If you want to know, really, why photographers take pictures–or maybe, as a photographer, only why I take pictures–it’s because we want these portals, these things that take us back to very specific places in our lives. I want to be able, when I am very old, to remember what it was like to be a new husband, a new father. I want to remember what it felt like, smelled like, tasted like. I want to be able to remember the woodsmoke lingering among the redwoods as I drove to a wedding in Cazadero. I want to remember, vividly, all the important and fleeting moments of my life.

It’s an impossibly Sisyphean task, of course. But maybe not. Maybe, just maybe, one image, or word, or sentence that you utter into the great darkeness will touch somebody. Maybe it will trigger something as deep in them as it is in you, and they will feel something that is beyond images and words, that is part of the very fabric of who we are.
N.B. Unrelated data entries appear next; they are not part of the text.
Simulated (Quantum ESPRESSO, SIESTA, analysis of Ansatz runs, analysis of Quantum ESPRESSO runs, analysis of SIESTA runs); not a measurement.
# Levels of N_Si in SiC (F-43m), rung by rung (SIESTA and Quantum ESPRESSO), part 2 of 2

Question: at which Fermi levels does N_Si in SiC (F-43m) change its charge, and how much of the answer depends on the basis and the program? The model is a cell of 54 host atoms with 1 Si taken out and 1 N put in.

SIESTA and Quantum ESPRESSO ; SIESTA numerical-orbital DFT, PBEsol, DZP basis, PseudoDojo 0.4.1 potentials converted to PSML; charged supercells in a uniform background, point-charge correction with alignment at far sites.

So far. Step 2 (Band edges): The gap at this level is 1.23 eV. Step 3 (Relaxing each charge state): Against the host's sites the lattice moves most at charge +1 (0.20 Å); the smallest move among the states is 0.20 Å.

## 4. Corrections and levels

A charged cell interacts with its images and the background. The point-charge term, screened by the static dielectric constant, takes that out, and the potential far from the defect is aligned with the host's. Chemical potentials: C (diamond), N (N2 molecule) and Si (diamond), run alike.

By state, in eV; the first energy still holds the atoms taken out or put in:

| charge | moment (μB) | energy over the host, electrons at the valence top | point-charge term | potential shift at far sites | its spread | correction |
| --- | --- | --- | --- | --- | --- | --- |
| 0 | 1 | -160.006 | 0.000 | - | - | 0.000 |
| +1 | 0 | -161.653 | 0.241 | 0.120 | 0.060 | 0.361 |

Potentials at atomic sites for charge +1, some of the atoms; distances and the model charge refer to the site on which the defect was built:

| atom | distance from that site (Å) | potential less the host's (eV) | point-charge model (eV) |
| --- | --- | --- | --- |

I know that’s a lot to take in, to swallow, to think about here, as we near 1am. But it’s real, and raw, and someone came through for me in such a beautiful and unexpected way. I felt it would be a disservice to whatever single person reading this to be dishonest, to be distant, to be removed. To ignore the fatigue, the margaritas.

This is LIFE, people–these little shreds of things, these everyday trinkets carried by those we love. You never know which ones will be the most important until you see them, hear them, or smell them. But then you know.

Perfectly, I received my Pride in Tobacco patch (along with some other rad hipster swag) on my dad’s birthday. Maybe he won’t appreciate it in quite the way I do, but that hat is one of the symbols of my dad–who he is, what he stands for, what we have experienced together. So even though I’ve never been able to get straight whether his birthday is on the ninth or the tenth, maybe he’ll forgive me.

So happy birthday, dad. And thank you, from the deepest darkest depths of my heart, Robert and Dawn. You have compelled me to write a ridiculous rambling way-too-personal-blog.

I can’t thank you enough.

 

One Comment

  1. Pat holton on Aug 10, 2013 at 11:56 am

    You write so beautifully. Tobacco is certainly inextricably tied to my life, growing up in a small town whose livelihood was tobacco. Moving to Durham when American Tobacco was still in biz, the air smelled of tobacco…..just like Kinston. So many memories of black people picking tobacco, hauling it in on flat bed wagons pulled by mules, tying it to poles and hanging it in curing barns on Grandaddy Casey’s property.